I thought I understood Spectral Clustering well enough till I came across these two paragraphs:

Graph Laplacians are interesting linear operators attached to graphs. They are the discrete analogues of the Laplace-Beltrami operators that appear in the Hodge theory of Riemannian manifolds, whose null spaces provide particularly nice representative forms for de Rham cohomology. In particular, their eigenfunctions produce functions on the vertex set of the graph. They can be used, for example, to produce cluster decompositions of data sets when the graph is the 1-skeleton of a Vietoris-Rips complex. We ﬁnd that these eigenfunctions (again applied to the 1-skeleton of the Vietoris-Rips complex of a point cloud) also can produce useful ﬁlters in the Mapper analysis of data sets

– From Prof. Gunnar Carlsson’s survey Topology and Data. (More on this survey as a manifesto for “Topology and Data” in a later post). That aside, I do like how the image on the wiki entry for Vietoris-Rips complex looks like:

A little less intimidating ( now this almost borders on “ofcourse that’s how it is”. I am interested in the same reaction for the paragraph above some months later):

A related application [of the graph laplacian] is “Spectral Clustering”, which is based on the observation that nodal domains of the first eigenvectors of the graph laplacian can be used as indicators for suitably size-balanced minimum cuts.

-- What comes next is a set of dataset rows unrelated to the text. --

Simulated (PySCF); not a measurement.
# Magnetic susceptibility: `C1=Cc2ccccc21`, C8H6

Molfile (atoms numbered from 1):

– From Laplacian Eigenvectors of Graphs linked in the previous post. While this isn’t really as compressed as the lines above, they made me think since I did not know about Courant’s Nodal domain theorem. Like I did in the previous blog post, I would highly recommend this (about 120 page) book. It soon covers the Nodal Domain theorem and things make sense (even in context of links between PCA and k-means and Non-Negative Matrix Factorization and Spectral Clustering, at least in an abstract sense).